Open RAN Q&A: RAN Intelligent Controller (RIC)
RAN Intelligent Controller
At the O-RAN Alliance Plugfest at the end of last year, VIAVI, alongside partners AT&T, Samsung and Nokia, demonstrated an end-to-end traffic steering use case based on a number of open source components. One of these was the near real-time RAN Intelligent Controller platform, or RIC. Central to the demo was VIAVI’s TeraVM O-RAN RIC Tester, a virtualized tool which developers can use to ensure that the RIC is working as it should.
What is the RIC? How does this function as part of an open network? Which RIC products are currently available to the operator market? And how can operators ensure that the RIC is tested thoroughly to ensure easy, streamlined network development and roll-out?
VIAVI answers your quick RIC questions…
1. What is a RAN Intelligent Controller and how does it help operators?
The RAN intelligent Controller is cloud native, and a central component of an open and virtualized RAN network. The RIC aligns with 3GPP release 15 and beyond and supports network slicing, eMBMS, MCx etc.
It helps operators to optimize and launch new services by allowing them to make the most of network resources. It also helps operators to ease network congestion.
2. How does the RIC work?
The RIC enables interoperability across different hardware (O-RU, servers) and software (O-DU/O-CU) components in an O-RAN architecture. It features a standardized interface – called the E2 – from the O-CU and O-DU to the RIC. It’s along that interface that the RIC receives measurements from the RAN about the performance of the network.
It then makes intelligent decisions to improve things like subscriber positioning, handover to a cell, and changing to different frequency. It adapts any variables in order to optimize the subscriber experience and network performance. To affect these improvements, intelligence is then sent back across the interface to the RAN. A measurement is then made to see if there’s been an improvement.
3. Who’s doing what in the RIC market?
At the start of this year, Juniper Networks and Türk Telekom announced a global licensing agreement with Netsia, a subsidiary of Türk Telekom, which would see Juniper gaining access to its RIC technology and patents. The move was designed to help Juniper to develop and sell products and solutions that integrate with the RIC.
According to the companies, it will allow Juniper to offer a cloud-native, scalable platform with end-to-end network slicing and orchestration across next-generation access, IP transport and core networks. The ultimate goal? Accelerating innovation in support of the O-RAN ecosystem. Like VIAVI, both are members of the O-RAN Alliance.
A couple of months later, in March 2021, a new member joined the O-RAN Alliance with the aim of contributing to working groups related to RIC. Subex will use its experience in machine and deep learning technologies to help develop open RAN architectures that use embedded AI.
Sterlite (STL) is also in the RIC market. Its product aligns with ORAN specs and, with near real-time control functionalities, enables things like RAN slicing, QoS control, and radio resource management. It also enables functions such as per UE controlled load balancing, radio database management, interference detection and mitigation.

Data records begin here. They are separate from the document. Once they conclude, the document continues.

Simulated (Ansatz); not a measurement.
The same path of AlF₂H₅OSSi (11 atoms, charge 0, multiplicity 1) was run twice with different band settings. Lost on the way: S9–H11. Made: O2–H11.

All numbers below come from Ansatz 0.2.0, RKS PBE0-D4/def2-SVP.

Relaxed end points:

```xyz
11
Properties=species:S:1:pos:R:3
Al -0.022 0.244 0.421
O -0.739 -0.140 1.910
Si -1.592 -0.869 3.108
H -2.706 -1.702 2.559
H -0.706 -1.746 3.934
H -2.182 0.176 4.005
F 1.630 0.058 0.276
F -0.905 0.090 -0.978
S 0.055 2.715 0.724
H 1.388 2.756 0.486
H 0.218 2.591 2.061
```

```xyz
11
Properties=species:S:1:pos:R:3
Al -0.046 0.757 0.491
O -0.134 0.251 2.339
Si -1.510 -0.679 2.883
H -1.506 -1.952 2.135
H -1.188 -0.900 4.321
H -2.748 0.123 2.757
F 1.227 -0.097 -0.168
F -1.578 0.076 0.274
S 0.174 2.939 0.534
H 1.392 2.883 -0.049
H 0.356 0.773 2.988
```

A number of third-party players are also developing applications (xApp) that sit on the RIC and do their own intelligence that feeds back into the RIC.
4. What are the challenges of testing the RIC?
All the messages coming from the RAN into RIC need to go over the E2 interface. However, most developers won’t have a RAN to test the RIC with. They therefore need a way to emulate the RAN traffic scenarios in order to test the functions of the RIC. They also need to be able to test in real time, given that much of the RIC’s functionality is performed in real time or near real time.
Operators need a way to do all of this in a lab environment, before costly network roll-outs and before they then experience troubleshooting problems which could impact the quality of the end user experience.
5. How is VIAVI enabling RIC testing?
VIAVI is enabling operators to test the RIC and in doing so is helping to expedite the roll-out of open RAN networks and architectures. We’ve developed a means of testing the E2 interface itself, creating the volume and scale of messages that would go across E2 interface in a real-world network scenario. We can also emulate the O-CU and O-DU, as well as the output from the RIC.
This is thanks to our developments of TeraVM, which can provide the emulated RAN (the measurements) to the RIC under test and then receive the outputs/decisions from the RIC and modify according to the proposed changes from the RIC. This makes it easy to see if changes improve the RAN efficiency.
Extending the capabilities of TeraVM is just one way that we’re supporting the evolution of networks, and working with operators to ensure easy, cost-effective ways of testing and readying their networks for their subscribers.